I was wondering if anybody knows what happens after you use your carbon water filter long enough so that it’s no longer filtering stuff out of the water. Does it just give you unfiltered water, basically? Or is there a downside risk to using a filter past its useful lifetime?
I read somewhere recently that a carbon filter could actually start dumping the stuff it’s already filtered out once it gets overloaded, making the water even more contaminated than just tap water. But… I don’t know whether that is really possible or likely and, if so, under what conditions. Maybe somebody in the water filter industry was just trying to scare me into buying filters more often. Does anyone have any good info on this?










Charcoal filters act by binding certain chemicals to the activated carbon element based on polarity. Once they are saturated, they simply stop binding.
However, if a stronger (i.e.: more active) chemical comes along, it will replace less active chemicals already in the filter – it is not dumping per-se, but replacing what is already there.

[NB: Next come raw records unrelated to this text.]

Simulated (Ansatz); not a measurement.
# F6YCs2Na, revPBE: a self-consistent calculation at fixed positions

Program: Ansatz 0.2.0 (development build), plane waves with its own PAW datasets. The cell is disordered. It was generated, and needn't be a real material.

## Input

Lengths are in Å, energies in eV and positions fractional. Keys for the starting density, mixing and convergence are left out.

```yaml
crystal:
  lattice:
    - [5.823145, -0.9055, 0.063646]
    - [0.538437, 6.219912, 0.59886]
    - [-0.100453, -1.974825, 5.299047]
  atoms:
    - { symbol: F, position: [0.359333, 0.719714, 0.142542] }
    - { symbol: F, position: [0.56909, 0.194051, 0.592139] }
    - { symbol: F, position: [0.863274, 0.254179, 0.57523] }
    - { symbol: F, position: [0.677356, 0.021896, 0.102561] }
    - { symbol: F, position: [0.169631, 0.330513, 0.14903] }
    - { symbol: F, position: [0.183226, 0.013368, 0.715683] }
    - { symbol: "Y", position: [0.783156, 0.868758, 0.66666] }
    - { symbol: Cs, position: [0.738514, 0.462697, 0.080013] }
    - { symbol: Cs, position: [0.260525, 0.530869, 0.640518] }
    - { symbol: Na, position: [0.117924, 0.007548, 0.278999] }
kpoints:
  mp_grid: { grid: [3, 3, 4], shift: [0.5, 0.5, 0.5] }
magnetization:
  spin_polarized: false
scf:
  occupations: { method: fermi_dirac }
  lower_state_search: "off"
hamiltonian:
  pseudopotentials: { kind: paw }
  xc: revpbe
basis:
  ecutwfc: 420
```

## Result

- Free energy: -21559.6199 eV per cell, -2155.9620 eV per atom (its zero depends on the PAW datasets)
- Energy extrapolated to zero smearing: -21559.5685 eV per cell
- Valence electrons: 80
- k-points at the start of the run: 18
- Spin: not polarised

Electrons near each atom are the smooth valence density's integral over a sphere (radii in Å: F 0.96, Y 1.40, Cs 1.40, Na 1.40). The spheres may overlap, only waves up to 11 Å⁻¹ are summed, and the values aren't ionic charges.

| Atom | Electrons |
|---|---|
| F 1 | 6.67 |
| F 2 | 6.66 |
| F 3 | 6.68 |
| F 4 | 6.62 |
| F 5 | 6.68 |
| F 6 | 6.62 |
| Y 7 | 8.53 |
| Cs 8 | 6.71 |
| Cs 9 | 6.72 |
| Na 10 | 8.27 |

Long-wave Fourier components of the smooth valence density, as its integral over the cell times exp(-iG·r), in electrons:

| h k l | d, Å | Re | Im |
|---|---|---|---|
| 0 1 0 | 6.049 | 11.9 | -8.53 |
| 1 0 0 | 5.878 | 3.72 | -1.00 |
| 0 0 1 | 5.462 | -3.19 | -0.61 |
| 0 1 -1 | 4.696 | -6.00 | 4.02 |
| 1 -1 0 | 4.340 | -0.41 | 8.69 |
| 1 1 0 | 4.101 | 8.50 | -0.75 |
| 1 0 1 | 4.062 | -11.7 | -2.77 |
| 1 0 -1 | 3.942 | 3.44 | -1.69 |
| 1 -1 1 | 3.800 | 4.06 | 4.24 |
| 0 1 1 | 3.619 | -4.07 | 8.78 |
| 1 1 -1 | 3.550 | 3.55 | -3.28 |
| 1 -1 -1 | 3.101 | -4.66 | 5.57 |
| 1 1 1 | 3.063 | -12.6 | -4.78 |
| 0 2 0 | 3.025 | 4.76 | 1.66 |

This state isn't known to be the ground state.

As such elements become more and more saturated, the binding qualities will also start to respond to water temperature – so a high water temperature could also cause a release of loosely bound chemicals.
In other words, it is a moving target. The point is to replace such filters sufficiently frequently to avoid the problem in the first place. And this timing will be a function of the amount of water used and the sorts of chemicals and contaminants to be removed, and the quantities in which they are present.